I typically stay out of debates on Facebook because I value my time. But many beautiful friends texted, called and emailed me to show their frustration, support and doubt around the George Floyd controversy and the protest and unrest that has ensued. So I waded. I replied to a comment on a post about a NFL player’s concern about kneeling during the national anthem. The poster was livid that a group of players were “coerced into supporting the ‘other side’ in their desire to kneel and disrespect our country.” I share my reply here.


I’m disheartened that the conversation has come to this.

First, let’s roll back the conversation about “the other side.” There is only one side; it’s either “human race” or “American.” Whichever side we pick, we must still look at the issue–whether kneeling at a football game or being kneeled on–from a unified point of view. Either that, or we fight over the nuances and not the issue. 

My father was a Marine; he fought for this country. My brothers are educated black men; both have been profiled and treated negatively by the police. In this country, both realities are true. 

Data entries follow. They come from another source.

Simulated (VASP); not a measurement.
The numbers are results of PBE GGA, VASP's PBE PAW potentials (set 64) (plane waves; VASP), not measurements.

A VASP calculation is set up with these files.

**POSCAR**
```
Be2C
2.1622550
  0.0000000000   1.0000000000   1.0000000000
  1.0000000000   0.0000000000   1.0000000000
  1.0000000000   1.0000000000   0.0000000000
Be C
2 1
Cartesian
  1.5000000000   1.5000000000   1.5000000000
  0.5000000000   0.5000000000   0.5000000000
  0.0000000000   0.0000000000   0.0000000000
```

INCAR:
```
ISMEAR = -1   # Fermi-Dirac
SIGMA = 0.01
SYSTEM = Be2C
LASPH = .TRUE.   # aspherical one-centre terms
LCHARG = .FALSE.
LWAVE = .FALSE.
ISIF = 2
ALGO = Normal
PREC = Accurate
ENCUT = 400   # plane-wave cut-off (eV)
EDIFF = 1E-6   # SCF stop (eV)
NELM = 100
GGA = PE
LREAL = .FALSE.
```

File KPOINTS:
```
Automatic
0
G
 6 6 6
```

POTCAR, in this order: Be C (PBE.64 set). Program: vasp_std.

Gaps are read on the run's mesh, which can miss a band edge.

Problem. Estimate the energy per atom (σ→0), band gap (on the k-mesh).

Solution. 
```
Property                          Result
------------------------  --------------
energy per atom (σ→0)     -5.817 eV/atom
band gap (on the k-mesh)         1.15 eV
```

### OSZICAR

We get to love this country and also want it to be better, but growth only comes when we battle with our own instincts to argue. When we come at things from my side, your side, my tribe, your tribe, we regress as a nation, as a people, as a society. 

Look at the internally warring nations in this world and compare their quality of life to ours. There is no comparison because our country was built by a lot of tough immigrants who found ways to work out their baggage.

Second, we’re all hurt, disappointed and afraid. No one likes seeing people murdered in the streets and no one benefits from character attacks. It sucks both ways. Let’s acknowledge that we’re in a moment, but remember that we have more in common than we have differences.

This kneeling thing is an albatross. Calling protesters looters is a decoy. It’s a distraction from the core issue, which is that the values that established our country and were then later revised, are not being appreciated. The more we forget first principles, the more we fight over the scraps and the details. The more we fight, the more we forget who we are. And the more we forget who we are, the more dangerous this country becomes for everyone.

Be curious. Ask questions. Be uncomfortable. Debate more. If everyone you’re debating with looks and believes like you, change that. We’re an incredible country. Diversity and unique perspectives is what makes us great, not factions or sides.

My opinion.

——–

Several hundred people responded. In the midst, someone asked me how I would address these issues. The answer is simple but not easy. It’s to address 1) the personal/individual, then the 2) systemic and, then, 3) the cultural. In that order:

  1. Hold people and individuals accountable for bad behavior.
  2. Identify system breakdowns in our justice, education, and financial institutions, and flow in training, awareness and light governance.
  3. Talk openly and without blame about the solution; allow people to voice grievances. Outline a better future. Lead. Reinforce good behavior.

The answer? It lies in leadership. We need strong, bold and integrity-based leaders.